His description assumes an octet-sized byte.  The /POLY/ is the (truncated)
divisor.  The /INIT/ is the initial remainder, assuming the unaugmented version
of CRC processing is used.  (If you're using an augmented-style CRC, you have to
undo the effect of the built-in zero-augment before initialization.)

[endsect]

The two function templates and two class templates in this library provide ways
to carry out CRC computations.  You give the various __RMCA__ parameters as
template parameters and/or constructor parameters.  You then submit all the
message data bytes at once (for the functions) or piecemeal (for the class
objects).

[endsect]

Note that some error-detection techniques merge their checksum results within
the message data, while CRC checksums are either at the end (when augmented,
without either kind of reflection, with a bit-width that's a multiple of byte
size, and no XOR mask) or out-of-band.

[endsect]
[section:crc_basic  Theoretical CRC Computer]

    #include <cstddef>  // for std::size_t

    namespace boost
    {
        template < std::size_t Bits >
        class crc_basic;
    }

The [*`boost::crc_basic`] class template acts as an unaugmented-CRC processor
that can accept input at the bit-level.  It only takes one __RMCA__ parameter as
a template parameter, the /WIDTH/, which determines the built-in unsigned integer
type used for division registers.  The other __RMCA__ parameters can be passed
on through the constructor.  (Most of the parameters have defaults.)

The integer type used for registers is published as `value_type`, while the
__RMCA__ attributes can be discovered as:

[table:crc_basic_rmca  RMCA Parameters in boost::crc_basic
    [[Parameter]  [Member Name]                 [Kind]                               [Expression Type]]
    [[['WIDTH]]   [`bit_count`]                 [class-static immutable data member] [`std::size_t`]]
    [[['POLY]]    [`get_truncated_polynominal`] [`const` member function]            [`value_type`]]
    [[['INIT]]    [`get_initial_remainder`]     [`const` member function]            [`value_type`]]
    [[['REFIN]]   [`get_reflect_input`]         [`const` member function]            [`bool`]]
    [[['REFOUT]]  [`get_reflect_remainder`]     [`const` member function]            [`bool`]]
    [[['XOROUT]]  [`get_final_xor_value`]       [`const` member function]            [`value_type`]]
]

Since most of the parameters are specified at run-time, you can reuse a single
computer object for separate runs with differing parameters.  The type uses the
automatically-defined copy/move/assign and destruction routines.
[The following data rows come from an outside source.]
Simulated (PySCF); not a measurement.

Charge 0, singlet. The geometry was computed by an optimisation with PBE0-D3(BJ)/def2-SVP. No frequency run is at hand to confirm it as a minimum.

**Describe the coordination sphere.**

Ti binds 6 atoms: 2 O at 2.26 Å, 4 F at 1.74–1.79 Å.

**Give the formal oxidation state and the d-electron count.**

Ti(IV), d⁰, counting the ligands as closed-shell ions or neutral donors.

[import ./crc_examples.cpp]
[crc_basic_reuse]

This example necessarily demonstrates input and output.  There is one output
member function, `checksum` that returns the remainder from the CRC steps plus
any post-processing reflection and/or XOR-masking.  There are several options
to submit input data for processing:

[table:crc_basic_input  Member Functions for Input in boost::crc_basic
    [[Member Function] [Input Type/Style]]
    [[`process_bit`]   [A single bit.]]
    [[`process_bits`]  [A specified number of bits within the given byte.
     Reading starts from the highest-order desired bit.]]
    [[`process_byte`]  [An entire byte.  The bits within the byte are read in an
     order consistent with `get_reflect_input`.]]
    [[`process_block`] [All bytes in the range.  The range is defined by a
     pointer to the first byte and another pointer to one (byte) past-the-end.]]
    [[`process_bytes`] [All bytes in the range.  The range is defined by a
     pointer to the first byte and a count of number of bytes to read.]]
]

The input functions currently do not return anything.

[crc_piecemeal_run]

The input-influenced state of a computer object may be read with the
`get_interim_remainder` member function.  An object may be loaded with the same
kind of state with the one-argument version of the `reset` member function.
The state is the remainder from the CRC operations performed on all the
already-entered input, without any output post-processing.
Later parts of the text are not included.